WhoDunit
WhoDunit
Description
WhoDunit is an environment for evaluating deductive reasoning on murder mystery puzzles. It contains 100 cases where agents must gather information about suspects, weapons, locations, and clues to deduce who committed the murder, with what weapon, and where it occurred.
Capabilities
- Deductive reasoning and logical inference
- Multi-step information gathering
- Evidence synthesis and analysis
- Murder mystery puzzle solving
Compute Requirements
Agents are given a standard environment with no sandbox or file system access.
Tasks
There is one split in this environment:
- train: 100 tasks (75 elementary + 25 impossible difficulty)
Each case includes suspects with physical descriptions, potential weapons, locations, clues, and optionally motives and suspect statements.
Reward Structure
This is a multi-turn environment with partial credit scoring. Agents gather information using tools, then submit their answer via submit_answer.
3-Component Tasks: WHO (33.3%) + WHAT (33.3%) + WHERE (33.3%)
4-Component Tasks: WHO (25%) + WHAT (25%) + WHERE (25%) + WHY (25%)
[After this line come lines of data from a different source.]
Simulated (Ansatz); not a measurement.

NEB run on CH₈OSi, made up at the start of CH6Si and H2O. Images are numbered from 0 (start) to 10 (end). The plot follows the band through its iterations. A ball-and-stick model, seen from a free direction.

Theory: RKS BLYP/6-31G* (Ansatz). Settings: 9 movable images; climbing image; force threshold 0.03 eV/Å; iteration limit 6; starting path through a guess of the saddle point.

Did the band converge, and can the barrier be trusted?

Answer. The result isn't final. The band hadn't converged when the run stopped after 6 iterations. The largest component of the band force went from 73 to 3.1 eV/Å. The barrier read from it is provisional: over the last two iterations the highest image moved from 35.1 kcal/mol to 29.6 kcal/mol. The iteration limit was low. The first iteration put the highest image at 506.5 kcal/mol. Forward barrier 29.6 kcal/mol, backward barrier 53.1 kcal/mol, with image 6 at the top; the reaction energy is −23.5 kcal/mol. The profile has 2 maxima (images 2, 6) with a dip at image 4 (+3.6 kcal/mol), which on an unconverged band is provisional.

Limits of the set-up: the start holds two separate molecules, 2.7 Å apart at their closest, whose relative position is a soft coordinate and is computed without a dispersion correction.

Validation is deterministic case-insensitive exact match. Reward ranges from 0.0 to 1.0 based on correct components.
Data
Data consists of JSON files (tasks_elementary.json, tasks_impossible.json, exhibits.json) containing murder mystery cases with suspects, weapons, locations, clues, and ground truth answers. Data is stored on the OpenReward platform.
Tools
| Tool | Description |
|---|---|
list_suspects | View all suspects with physical descriptions and features. |
list_weapons | View all potential murder weapons with weight classifications. |
list_locations | View all locations where the murder could have occurred. |
list_clues | View all clues and evidence found at the crime scene. |
list_motives | View potential motives (if available for the case). |
list_statements | View suspect statements (murderer lies, others tell truth). |
view_exhibits | View exhibits referenced in clues. |
submit_answer | Submit who, what, where (and optionally why). Ends the episode. |
Time Horizon
Multi-turn. Agents gather information using multiple tool calls before submitting their final answer.
Environment Difficulty
[Put environment difficulty here]
Other Environment Requirements
There are no further environment requirements; WhoDunit works out of the box with the OpenReward endpoint without any external API keys.
Safety
Agents in WhoDunit solve fictional murder mystery puzzles in a standard environment. The environment does not present direct safety risks.